Ugly Christmas Sweaters Tied to Moth Decline

CONCORD, Mass.  This bucolic town north of Boston is the birthplace of Henry David Thoreau, often cited as America’s first environmentalist, and his spirit lives on in the attitudes of many current residents such as Millicent Fish, whose family can trace its roots here back to the 18th century.  “It’s a lovely place, and we’d like to keep it that way,” she says as she throws a pail-full of garbage onto her backyard compost heap.  “But I worry about the kind of planet we’re going to leave to the next generation.”


Concord, Mass.:  History so thick you can hit it with a stick.

Fish is always on the lookout for signs of natural decline, and undertook a hive-to-hive census of the town’s beehives last summer after she read of a decline in the population of the flying insects.  “Thank goodness they were all present and accounted for,” she says as she brushes a stray wisp of greying hair out of her eyes.  “I can move on to the next planetary crisis–moths.”


Save the moths!

With her preternaturally sensitive antennae for the detection of looming ecological disasters, Fish was able to decipher the meaning of a phenomenon that others missed, or even applauded.  “Unless my solar-powered calculator isn’t working, the number of moths has dropped dramatically in the past few years,” she says as she checks a spiral notebook in which she keeps a daily log of her observations, like Thoreau.  “There haven’t been as many flying around our porch light as there used to be, and I blame the whole ugly Christmas sweater fad.”

Fish is referring to the enthusiasm for gauche, tacky multi-colored sweaters depicting Christmas themes that has been adopted with an ironic attitude by young people.  Traces of the woolen clothing items, often required as tickets of admission to holiday parties, have been detected in the digestive systems of dead moths by those weird enough to look for such things, touching off “canary in the coal mine” alarms among scientists who own both canaries and coal mines.

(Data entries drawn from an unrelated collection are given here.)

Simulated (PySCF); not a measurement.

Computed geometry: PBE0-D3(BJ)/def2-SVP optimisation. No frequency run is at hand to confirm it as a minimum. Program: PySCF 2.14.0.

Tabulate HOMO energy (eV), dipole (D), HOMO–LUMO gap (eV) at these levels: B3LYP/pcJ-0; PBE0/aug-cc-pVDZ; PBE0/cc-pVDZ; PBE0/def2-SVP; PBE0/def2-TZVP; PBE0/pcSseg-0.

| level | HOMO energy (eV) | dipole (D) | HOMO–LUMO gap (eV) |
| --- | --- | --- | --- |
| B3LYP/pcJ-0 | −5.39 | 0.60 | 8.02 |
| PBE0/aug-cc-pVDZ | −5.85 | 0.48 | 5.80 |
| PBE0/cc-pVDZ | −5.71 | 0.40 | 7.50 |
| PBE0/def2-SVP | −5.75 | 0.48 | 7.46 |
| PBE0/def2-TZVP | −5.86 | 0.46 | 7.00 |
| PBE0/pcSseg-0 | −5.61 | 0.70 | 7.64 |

“If present trends continue, America will have enough ugly Christmas sweaters by the year 2029 to fill the Mariana Trench–and no moths,” says Christian Zwabekc, Professor of Lepidopterology at the Pringy Institute of Fashion in New York.  Why would anyone want more moths, this reporter asks him, to which Zwabekc replies  “I have to have something to study here, all the articles of clothing are taken.”


Mariana Trench:  Best place for your Christmas sweater.

Moths are winged insects that do stupid things such as fly into flames and eat sweaters.  They are related to butterflies, their better-dressed cousins who get all the favorable publicity received by the Lepidoptera family because they are pretty while moths have this creepy dust that comes off on your hands when you smush them.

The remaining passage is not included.